“The sacrifices of God are a broken spirit; a broken and contrite heart, O God, you will not despise.”
We’ve had a rough week. Yeah, another one. This time I actually shared my heart with some more people than I did last time. Interesting social experiment, I’m realizing (although that wasn’t my intent). I’m finding that when one shares the details of some family drama or crisis they are experiencing, the responses from the listeners will fall into one of a few different categories: some will offer their own advice on what they would do if their kid had screwed up so royally, some will maybe find the issue too big and scary or too alien to their own experiences that they can’t relate so they just offer a sympathetic shake of the head and an “I’m sorry” or “You’ll be in my thoughts,” some listen with their hearts and then share their own stories with you letting you know that they (or their kid) has also led a dark and dangerous life at one time and made it through to become upstanding, respectable citizens. Then there are the people who do all that they can to empathize and even take it a step further by offering prayer and scripture. Finally! Something I can use!

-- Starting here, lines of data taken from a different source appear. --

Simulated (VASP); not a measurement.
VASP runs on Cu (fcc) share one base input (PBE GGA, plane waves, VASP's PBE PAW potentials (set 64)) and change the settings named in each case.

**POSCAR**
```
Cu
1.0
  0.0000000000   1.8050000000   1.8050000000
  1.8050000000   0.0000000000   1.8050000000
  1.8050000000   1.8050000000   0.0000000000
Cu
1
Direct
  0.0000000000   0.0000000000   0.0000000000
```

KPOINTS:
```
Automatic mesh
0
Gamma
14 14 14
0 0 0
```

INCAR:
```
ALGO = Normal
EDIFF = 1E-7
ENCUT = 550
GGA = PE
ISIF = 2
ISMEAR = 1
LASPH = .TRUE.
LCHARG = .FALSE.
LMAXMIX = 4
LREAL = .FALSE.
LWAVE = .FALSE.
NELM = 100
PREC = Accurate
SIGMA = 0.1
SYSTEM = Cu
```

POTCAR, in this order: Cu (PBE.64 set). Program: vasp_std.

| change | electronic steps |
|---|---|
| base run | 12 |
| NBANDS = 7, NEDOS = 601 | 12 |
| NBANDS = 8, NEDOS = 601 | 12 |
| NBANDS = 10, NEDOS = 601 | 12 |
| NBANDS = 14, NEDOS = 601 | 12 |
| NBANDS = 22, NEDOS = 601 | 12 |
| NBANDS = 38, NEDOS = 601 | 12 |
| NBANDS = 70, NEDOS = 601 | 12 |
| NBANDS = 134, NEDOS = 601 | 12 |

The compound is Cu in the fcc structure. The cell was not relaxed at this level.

A good friend sent me a blog post written by a mother in a situation very similar to mine. It was so similar to mine, I’m now beginning to wonder if she hijacked my story or plagiarized it or was following me around for the past three years. No, just kidding. But still. . .one has to wonder. Anyway, my friend loved me enough to send me this post that didn’t “should” me but gave insights into her own experience and what worked for her and, even better, what God taught her through it. She quoted Revelation 5:8:
“. . .the four living creatures and the twenty-four elders fell down before the Lamb. Each one had a harp and they were holding golden bowls full of incense, which are the prayers of the saints.”
How beautiful is that! How did I not see it before? Do you know who those saints are? We are the saints. Followers of Christ are those saints. This verse says that my prayers become incense in golden bowls. Those prayers, my prayers, flow up to God when I offer Him the concerns of my heart. I had never considered my prayers in this way. Over the years, I’ve changed the way I pray. I’ve learned that God is not some cosmic Santa Claus waiting for me to send Him my wish list so He can give me everything I want without regard for what God deems best for me. I’ve learned to seek His will before my own (“Thy kingdom come, thy will be done.” Not my kingdom come, my will be done). I’ve learned that his thoughts are higher than mine, His ways not mine. So hopefully, I’ve progressed to the point where I’m not pestering Him too much or throwing spiritual temper tantrums. Ok, who am I kidding? I have my own book of lamentations. Point is, forward is forward, right people?
So I read the verses about golden bowls and wanted to hold fast to that image, wanted to have it ever before me, wanted to plaster it as my background image on my laptop screen. So I googled it. A number of images came up of shiny ancient golden bowls, and then a picture came up that I didn’t expect. It was a picture of the famous photo “Grace” by Eric Enstrom. Somewhere around 1918, Enstrom photographed an elderly man who appears to be praying over a simple meal. Why did this image appear when I searched for images of golden bowls? Because Google seemed to make the connection between the Revelation reference and the photo. That man sitting at the table offering thanks for the loaf of bread and the bowl of soup or asking God for forgiveness or lamenting a prodigal child is filling golden bowls. If he has faith, he knows that God will honor those prayers even as they offer Him, our Heavenly Father, a sweet aroma.